Tata Power has five supercritical units of 800 megawatts each at Mundra. The plant accounts for nearly one-fourth of Tata Power's total electricity generation capacity of 16 gigawatts. These plants accounted for INR 112.9 billion of the company's consolidated turnover of INR 645.02 billion in the previous financial year.
As per the power purchase agreements, Tata Power supplies electricity from its Mundra plant to Gujarat, Rajasthan, Maharashtra, Haryana, and Punjab at a fixed tariff. These power purchase agreements do not allow the company to pass on any increase in the cost of imported coal to buyers of the power it produces. Only if and when the government imposes Section 11 of the Electricity Act, 2003, the power producers are allowed to recover the actual fuel cost from electricity buyers. For Tata Power's Mundra plant, this arrangement existed from May 2022 till Jun. 30, 2025. With the provision ceasing to be in force since Jul. 1, Tata Power was forced to suspend generation from Jul. 3., as it could not recover the full fuel cost. This affected its earnings for the September quarter.

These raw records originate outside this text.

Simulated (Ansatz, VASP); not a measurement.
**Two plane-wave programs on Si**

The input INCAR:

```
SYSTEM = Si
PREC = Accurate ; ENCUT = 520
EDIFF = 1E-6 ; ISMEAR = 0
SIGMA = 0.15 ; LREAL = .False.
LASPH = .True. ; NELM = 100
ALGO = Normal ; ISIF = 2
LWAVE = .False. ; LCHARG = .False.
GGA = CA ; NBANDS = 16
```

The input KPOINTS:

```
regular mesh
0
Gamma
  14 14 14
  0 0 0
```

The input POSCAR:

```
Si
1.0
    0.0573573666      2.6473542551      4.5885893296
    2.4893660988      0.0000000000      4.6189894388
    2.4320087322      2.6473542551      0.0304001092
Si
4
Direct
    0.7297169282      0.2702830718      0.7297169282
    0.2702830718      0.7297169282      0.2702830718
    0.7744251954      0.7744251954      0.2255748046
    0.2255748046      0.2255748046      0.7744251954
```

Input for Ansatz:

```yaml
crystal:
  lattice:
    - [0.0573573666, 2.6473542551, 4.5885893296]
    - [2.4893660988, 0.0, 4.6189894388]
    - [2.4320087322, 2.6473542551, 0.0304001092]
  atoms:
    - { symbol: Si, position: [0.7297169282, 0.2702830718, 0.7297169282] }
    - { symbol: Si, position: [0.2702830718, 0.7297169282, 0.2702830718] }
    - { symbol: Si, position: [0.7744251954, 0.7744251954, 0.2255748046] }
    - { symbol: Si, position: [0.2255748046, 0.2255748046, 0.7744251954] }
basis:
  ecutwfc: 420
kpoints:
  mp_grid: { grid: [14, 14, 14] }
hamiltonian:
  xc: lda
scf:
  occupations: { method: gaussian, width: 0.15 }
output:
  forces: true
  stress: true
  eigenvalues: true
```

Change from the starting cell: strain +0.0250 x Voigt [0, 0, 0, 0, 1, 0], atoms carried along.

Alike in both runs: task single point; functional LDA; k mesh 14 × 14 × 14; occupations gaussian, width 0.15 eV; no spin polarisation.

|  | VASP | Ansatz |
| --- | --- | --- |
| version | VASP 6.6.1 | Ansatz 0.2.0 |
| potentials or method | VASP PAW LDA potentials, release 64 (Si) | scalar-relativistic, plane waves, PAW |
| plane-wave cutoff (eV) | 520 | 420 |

Tata Power reported lower-than-expected earnings for the September quarter. The electricity generation and electric utility company's consolidated net profit for the quarter fell nearly 1% on year to INR 9.19 billion, below the Street's view of INR 9.95 billion. Its consolidated revenue from operations for the quarter also fell nearly 1% on year to INR 155.45 billion, way below the analysts' expectation of INR 168.82 billion.
The management also identified early and prolonged rains as one of the key reasons for a "tough" September quarter. It said that this affected demand for electricity and it was also the reason that it could not run Mundra power plant. However, it said that this time they are looking for a long-term solution rather than depending on imposition of Section 11 of the Electricity Act every year to recover its costs. "...we're kind of ensuring that post-discussions with Gujarat, we're also close with the remaining states. The idea is to close it as fast as possible," the management said.
The company is optimistic that while Mundra has been its biggest challenge in the quarter gone by, rest of its business, including renewables and transmission and distribution, would continue to improve going ahead. The company said it hopes to add 700 megawatts of renewable energy in the December quarter and another 600 megawatts in the March quarter, taking the total renewable addition to 1.5 gigawatts in FY26 and total operating renewables capacity to 7 gigawatts. This addition is still lower than its targeted run rate of adding 2.5 gigawatts of renewables every year for coming two financial years. "Whatever is remaining will get completed in the year thereafter," the management added.
The company plans to spend nearly 60% of its remaining capital expenditure for the current financial year on renewables. Tata Power had set a target of spending INR 250 billion in capex for FY26. Of this, it has already spent INR 75 billion in Apr-Sept. Of the remaining, it will spend around 60% in renewables and rest in other business.
The company's borrowings for the September quarter rose INR 64 billion, taking the company's total debt to INR 540 billion, the management said. "...even with this rise in debt, our leverage ratios are very good. Our net debt to underlying earnings before interest, tax, depreciation, and amortisation remains 3.3 and our net debt to equity is 1.2, which is very competitive, especially in the infrastructure industry," the management said.
On Tuesday, shares of the company closed flat at INR 395.60 on the National Stock Exchange. The company announced its September quarter earnings post-market hours.